Within this dialog, you can choose predicates used in merges by predicate abstraction.

An abstraction predicate is a unary mapping from terms of suitable type to formulae. You can construct such mappings here by registering placeholder variables (e.g., int i or java.lang.String s) and using those in the predicate definition (e.g., s = null). For each sort of placeholder predicates, a finite lattice for merges with abstraction is constructed.

Thus, it does not make sense to register multiple placeholders of the same type. Furthermore, each abstraction predicate definition must contain exactly one placeholder which then also determines the type of the predicate.

There are three lattice types you can choose; your choice determines how abstract domain elements will be constructed from the given abstraction predicates. Your options are:

Simple Predicates Lattice

This lattice type consists out of a bottom element, one abstract domain element for each of your abstraction predicates, and a top element.

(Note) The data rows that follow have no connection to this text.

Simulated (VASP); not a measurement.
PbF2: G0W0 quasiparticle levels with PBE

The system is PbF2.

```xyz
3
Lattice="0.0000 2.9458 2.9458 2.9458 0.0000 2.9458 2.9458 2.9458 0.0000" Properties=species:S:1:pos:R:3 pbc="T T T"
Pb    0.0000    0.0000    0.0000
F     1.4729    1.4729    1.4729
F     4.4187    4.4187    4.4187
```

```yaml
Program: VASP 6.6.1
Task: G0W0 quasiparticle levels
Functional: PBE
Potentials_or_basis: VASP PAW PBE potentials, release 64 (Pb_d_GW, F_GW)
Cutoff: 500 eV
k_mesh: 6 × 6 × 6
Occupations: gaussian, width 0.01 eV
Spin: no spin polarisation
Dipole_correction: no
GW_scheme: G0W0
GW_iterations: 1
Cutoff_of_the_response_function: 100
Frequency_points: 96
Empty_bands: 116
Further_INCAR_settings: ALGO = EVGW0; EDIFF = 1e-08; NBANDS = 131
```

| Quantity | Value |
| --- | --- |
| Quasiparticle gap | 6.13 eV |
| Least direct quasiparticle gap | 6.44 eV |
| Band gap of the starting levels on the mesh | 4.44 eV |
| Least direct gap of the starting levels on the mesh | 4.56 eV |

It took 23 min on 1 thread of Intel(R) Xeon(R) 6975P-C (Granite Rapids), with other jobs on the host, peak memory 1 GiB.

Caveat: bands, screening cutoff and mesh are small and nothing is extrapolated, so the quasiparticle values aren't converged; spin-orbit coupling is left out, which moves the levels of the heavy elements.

Conjunctive Predicates Lattice

In this lattice, all 2^n combinations of your predicates are combined using conjunction. The iterator of this lattice returns a bottom element, then the conjunction of all n predicates, then all conjunctions of length n-1 of the predicates, and so on. Finally, the top element is returned.

Disjunctive Predicates Lattice

Similar to the conjunctive lattice, but with disjunctions and reversed order: After the bottom element, the next elements correspond to one predicate each, then follow all disjunctions of length 2, and so on. You have to make sure that at most the disjunction of all predicates is valid, but no combination before.